In the Condensed Perfection of Wisdom Sutra, Buddha says:

`If you search for your body with wisdom, you cannot find it.`

This implies that if we search for our mind, our I, and all other phenomena with wisdom we cannot find them.

This proves that the things that we normally see do not exist. If they exist, why can we not find them when we search for them with wisdom? If the things we normally see actually exist, why can we not find them when we search for them with wisdom?

Because when we search for them with wisdom we cannot find them, this proves that the things that we normally see do not exist. However, when we search for our body, our I, and other phenomena with ignorance, normally we believe that we have found something. But in reality we have found the wrong object, that is inherently existent things, which do not actually exist.

How do we search for our body with wisdom? We normally see our body within its parts, such as the hands, legs, and so forth. This way of seeing our body is mistaken. Now, through relying upon Buddha’s teachings, we should contemplate as follows:

Are the individual parts of my body, such as my hands, legs, and so forth, my body? No, because these are parts of my body. My body is the part-possessor. The possessor and the possessions cannot be identical, cannot be one.

The collection of these parts is also not my body because it is a collection of things that are not my body.

I have no body other than its parts because when all the parts disappear, the body will also disappear. Therefore, I have no body other than its parts because when all the parts disappear the body will also disappear.

Through searching like this we will realize that the body that we normally see does not exist and we will perceive a mere absence of the body that we normally see. This mere absence of our body that we normally see is the emptiness of our body and is the real nature of our body.

This way of searching for our body with wisdom should be applied to our I and all other phenomena so that finally you can understand that all things, all phenomena, that we normally see do not exist.

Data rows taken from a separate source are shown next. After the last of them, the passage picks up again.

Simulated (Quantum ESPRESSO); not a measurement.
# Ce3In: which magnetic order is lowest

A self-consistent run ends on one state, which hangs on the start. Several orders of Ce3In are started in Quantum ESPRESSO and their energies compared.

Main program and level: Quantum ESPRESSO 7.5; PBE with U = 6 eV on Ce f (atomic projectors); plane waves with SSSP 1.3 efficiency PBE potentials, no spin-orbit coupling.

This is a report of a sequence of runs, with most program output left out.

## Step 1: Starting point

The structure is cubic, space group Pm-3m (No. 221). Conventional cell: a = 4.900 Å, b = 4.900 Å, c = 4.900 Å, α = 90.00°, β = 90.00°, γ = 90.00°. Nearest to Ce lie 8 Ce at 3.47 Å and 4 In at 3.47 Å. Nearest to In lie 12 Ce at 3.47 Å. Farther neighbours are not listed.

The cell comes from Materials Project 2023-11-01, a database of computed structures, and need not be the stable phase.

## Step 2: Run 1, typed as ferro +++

As I said before, we normally see our body within its parts. This way of seeing our body is mistaken because the body does not exist within its parts. We already checked – the individual parts are not our body, the collection of the parts is not our body, and there is no other body, so the body does not exist within its parts. But we normally see our body within its parts. This way of seeing our body is mistaken because the body does not exist within its parts.

But the body exists as mere name. In the Perfection of Wisdom Sutra, Buddha says:
`Shariputra, form aggregate is mere name. Likewise, space is also mere name.`
In this context, `space` means emptiness. In these words Buddha is saying that form aggregate, such as our body, our house, and so forth, exists as mere name. Space-like emptiness also exists as mere name.

For example, when we search for our body with wisdom, instead of finding our body it will disappear. What remains is the mere name of our body. This mere name of our body is the conventional truth of our body. The emptiness of our body is the ultimate truth of our body. These two truths are one nature and inseparable. The same nature, inseparable. For example, our body itself is conventional truth. The emptiness of our body is ultimate truth. These two – our body and the emptiness of our body – are one nature, inseparable.

As it says in the Heart Sutra:

`Emptiness is not other than form …`

`Form` means body.

`Emptiness is not other than form’

`… Form also is not other than emptiness.`

These two are one nature. This is called the `union of the two truths`

When we understand clearly that our body and the emptiness of our body are one nature, we have understood the union of the two truths, so that our understanding of emptiness is now complete, authentic.

Therefore, we are not denying the body. The body is conventional truth. The emptiness of the body is ultimate truth. These two truths are one nature, inseparable.

So if we think carefully, do the things we normally see exist? No, because they are inside emptiness, not outside of emptiness. In the space of emptiness, not outside, because they are inseparable.

This subject is immensely important, the most important subject for realizations of both Sutra and Tantra - to attain liberation and enlightenment. The most important subject, object of knowledge. So Je Tsongkhapa says:

`The essence of Buddhadharma is emptiness.`

This means understanding emptiness. The realization of emptiness is the essence of Buddhadharma.

There are many different levels of scholar. The supreme scholar is the scholar who knows the emptiness of phenomena. There are many Spiritual Teachers or Spiritual Guides. Among these, the Spiritual Teacher or Spiritual Guide who realizes the emptiness of phenomena is supreme. Je Tsongkhapa said.